The potential use cases for Generative AI provide useful insights into the many ways that humans and machines might complement each other’s work in the not-too-distant future.

To take just one example, a leadership team within a business may commission a market report before making a decision on launching a new product. Such a report will require staff to compile data from a multitude of sources before creating the kind of narrative that turns information into actionable intelligence.

A Generative AI tool can produce the report in a fraction of the time while also drawing on data resources that researchers might not consider. What you get is a more comprehensive document.

That doesn’t, however, mean that people are out of the picture. The report still has to be checked for accuracy and more importantly, it is humans who will use the findings to make strategic decisions.

In a different context, Generative AI is already being used to create marketing collateral in the form of ad copy, press releases and imagery. This can be created rapidly and deployed not across a full range of channels while also being targeted in bespoke formats to small, carefully identified subsets of consumers. Again, it is the marketers who direct the campaign. The software simply makes them more productive.

Increasingly, AI designed to produce software code will exponentially increase the output of companies in the digital economy. Freed from coding, engineers can focus on designing products.

So what will this mean? Well, in a recent Forbes article, Joanne Chen, a general partner at Foundation Capital put it simply. AI will be a force multiplier for human intelligence and productivity.

There are, however, questions that remain to be answered. In the same Forbes piece, contributor Maren Thomas Bannon acknowledged that in many cases, humans will be there to assist the software rather than the other way round.

For example, in the case of decision-making software – the kind of tool that is already being used to optimise supply chains or enable dynamic pricing – most of the decisions might be made by the machine, with people on hand only to ensure the AI is making the right calls.

In other cases, however – and the AI might be a kind of personal assistant for a human operator.

Taking the Right Road

So how can businesses navigate the options?

In a blog for the World Economic Forum, Ravin Jesuthasan, a transformation services leader at Mercer, recommends that businesses focus not on the technology itself in the first instance, but on the work that needs to be done.

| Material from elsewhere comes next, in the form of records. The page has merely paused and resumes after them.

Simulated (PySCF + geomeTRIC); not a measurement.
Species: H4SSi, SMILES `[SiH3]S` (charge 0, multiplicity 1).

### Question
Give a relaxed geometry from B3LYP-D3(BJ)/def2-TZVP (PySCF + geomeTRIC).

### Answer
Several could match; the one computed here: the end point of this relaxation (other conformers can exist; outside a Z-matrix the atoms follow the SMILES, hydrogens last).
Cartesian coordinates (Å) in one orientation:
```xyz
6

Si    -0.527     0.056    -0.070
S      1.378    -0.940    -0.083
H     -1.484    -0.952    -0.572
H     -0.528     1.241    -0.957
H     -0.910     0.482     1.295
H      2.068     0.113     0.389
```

What’s certain is that human employees will continue to be crucial to the success of organisations even as many repetitive tasks are being taken away and performed more efficiently by bots. So the question then is simply this. How best can objectives b? What combination of elements will result in the best outcomes? Once clear goals – such as increased productivity – have been established, the working processes can be designed.

Work will change, but it’s important to build an environment where people and AI complement each other.